Derby, Preakness winner California Chrome horse of the year
HALLANDALE BEACH, Fla. (AP) California Chrome's rags-to-riches story keeps getting better.
The winner of the Kentucky Derby and the Preakness last year picked up two Eclipse Awards at Gulfstream Park on Saturday night, including horse of the year - the biggest prize, one that would have figured to be unthinkable for the offspring of an $8,000 mare and $2,500 stallion.
California Chrome also won the Eclipse for 3-year-old males, getting more than three times the first-place nods that went to Breeders' Cup Classic champion Bayern.
''This has been an incredible journey,'' said Steve Coburn, California Chrome's co-owner.
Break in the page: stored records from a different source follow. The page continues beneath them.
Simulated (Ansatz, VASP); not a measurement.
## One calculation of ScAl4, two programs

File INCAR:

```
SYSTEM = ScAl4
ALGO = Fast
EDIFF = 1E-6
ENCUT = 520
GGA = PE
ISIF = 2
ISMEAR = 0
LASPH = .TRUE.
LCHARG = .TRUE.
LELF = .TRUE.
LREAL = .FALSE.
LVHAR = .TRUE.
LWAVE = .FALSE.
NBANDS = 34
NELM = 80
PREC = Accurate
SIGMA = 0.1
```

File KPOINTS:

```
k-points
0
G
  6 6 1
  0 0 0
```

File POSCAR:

California Chrome's bid to become the sport's first Triple Crown winner since 1978 was foiled in the Belmont Stakes when he finished tied for fourth, but his year was still an unmistakable success with just over $4 million in earnings and six wins in nine starts.
Bayern was also up for the horse-of-the-year award, as was Main Sequence - who went 4 for 4 in 2014, all on turf.
''This is a fairytale come true for us ... it's just amazing,'' Coburn said.
Todd Pletcher extended his record with a seventh Eclipse award as top trainer, all in the last 11 years. Chad Brown was second and Art Sherman - California Chrome's trainer - was third.
Pletcher recalled the story of how his application for stall space at Gulfstream when he was getting started in 1995 was denied.
''And rightfully so,'' Pletcher said. ''I had seven horses, four of them were owned by my dad and they were all maidens. So at that time, I never could have even dreamed that being nominated for an award like this was possible.''
Javier Castellano won his second straight Eclipse award in the jockey division, making the 11th rider in history to take that honor in consecutive years. Castellano was the top choice on 77 percent of the ballots cast.
Main Sequence got a pair of Eclipse awards, in both the older male category - edging Palice Malice in perhaps a surprise - and as a runaway winner in the male turf division over Wise Dan.
Kenneth and Sarah Ramsey repeated as Eclipse winners in the owner and breeder divisions. They took the owner Eclipse for a record-tying fourth time, the breeder one for the second straight year.
''It never gets old,'' Kenneth Ramsey said.
Texas Red was an upset winner of last year's Breeders' Cup Juvenile, a race that opened up when heavy favorite American Pharoah was scratched in the days leading up to the race with a foot problem. Voters rewarded American Pharoah's two wins in three races last year with the Eclipse, in the closest balloting - 126 votes for American Pharoah, 111 for Texas Red.
In many of the filly classes, the votes were runaways.
Out of the 265 ballots cast, Untapable was a unanimous selection for the 3-year-old filly Eclipse, Judy the Beauty got all but four votes in the female sprinter class, Dayaththespa got every first-place nod but five in the female turf division and Take Charge Brandi - who led all juveniles with just over $1.6 million in earnings last year - got 89 percent of the support in the 2-year-old filly division.
''I think you've made a smart decision,'' said Take Charge Brandi owner Willis Horton, as the room broke into laughs.
Others winners included Close Hatches (older female), Work All Week (male sprinter), Demonstrative (steeplechase horse) and Drayden Van Dyke (apprentice jockey). Retired track announcer Tom Durkin - who said he's allergic to horses - was given the Eclipse Award of Merit for outstanding lifetime achievement.
''All I ever had to do was describe what you made possible,'' Durkin said. ''It just doesn't seem right - but I'll take it.''
The Eclipse Awards are voted on by the National Thoroughbred Racing Association, Daily Racing Form and the National Turf Writers And Broadcasters.